Chaotic Not Random
Saturday, May 01, 2004

Every writer should read The Elements of Style, by William Strunk Jr. and E.B. White, at least once a year. If you care about writing and decide to spend $7.95 on a copy, however, brace yourself -- The Elements of Style will kick your ass. I recently completed my annual reading and was embarrassed and dismayed by how much I had forgotten in only twelve months, how much deadwood had crept into my writing, and how much vigor and clarity had drained out.

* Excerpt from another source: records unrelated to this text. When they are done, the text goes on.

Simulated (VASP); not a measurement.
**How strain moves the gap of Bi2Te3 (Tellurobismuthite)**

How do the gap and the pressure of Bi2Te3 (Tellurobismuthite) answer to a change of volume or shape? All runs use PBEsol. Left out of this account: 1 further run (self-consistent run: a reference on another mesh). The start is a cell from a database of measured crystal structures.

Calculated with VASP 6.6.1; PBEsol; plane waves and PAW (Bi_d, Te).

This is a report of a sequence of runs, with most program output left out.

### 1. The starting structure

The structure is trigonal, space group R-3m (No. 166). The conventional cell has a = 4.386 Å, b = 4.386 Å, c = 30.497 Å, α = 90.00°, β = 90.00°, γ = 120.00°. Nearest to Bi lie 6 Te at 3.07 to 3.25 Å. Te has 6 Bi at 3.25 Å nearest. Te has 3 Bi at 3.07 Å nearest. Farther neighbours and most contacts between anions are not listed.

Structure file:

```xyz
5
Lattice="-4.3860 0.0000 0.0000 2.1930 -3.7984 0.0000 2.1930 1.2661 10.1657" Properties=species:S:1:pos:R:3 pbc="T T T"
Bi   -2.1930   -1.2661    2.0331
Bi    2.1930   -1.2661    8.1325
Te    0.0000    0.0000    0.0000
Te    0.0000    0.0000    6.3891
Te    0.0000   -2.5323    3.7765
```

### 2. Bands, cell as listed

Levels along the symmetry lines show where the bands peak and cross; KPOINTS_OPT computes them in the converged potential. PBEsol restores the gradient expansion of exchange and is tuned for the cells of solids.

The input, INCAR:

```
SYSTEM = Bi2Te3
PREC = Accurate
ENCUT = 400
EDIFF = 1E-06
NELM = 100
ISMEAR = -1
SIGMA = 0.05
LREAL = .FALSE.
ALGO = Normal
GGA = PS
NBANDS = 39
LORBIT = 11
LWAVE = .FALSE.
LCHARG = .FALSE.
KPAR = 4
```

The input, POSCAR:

The Elements of Style is only 92 pages long. And a bar of gold weighs only 2.2 pounds. Pages 15 through 33 contain eleven Elementary Principles of Composition that will transform your writing, if you will let them. Among these Principles is the exhortation to "Omit needless words," advice exceptional not only for its value but for the force and economy with which Professor Strunk explains it:
Vigorous writing is concise. A sentence should contain no unnecessary words, a paragraph no unnecessary sentences, for the same reason that a drawing should have no unnecessary lines and a machine no unnecessary parts. This requires not that the writer make all his sentences short, or that he avoid all detail and treat his subjects only in outline, but that every word tell.
I photocopied those sixty-three words and taped them to the front on my monitor, where they stand guard, reminding me to write simply and with precision. Good writers seek to communicate, bad writers seek to impress.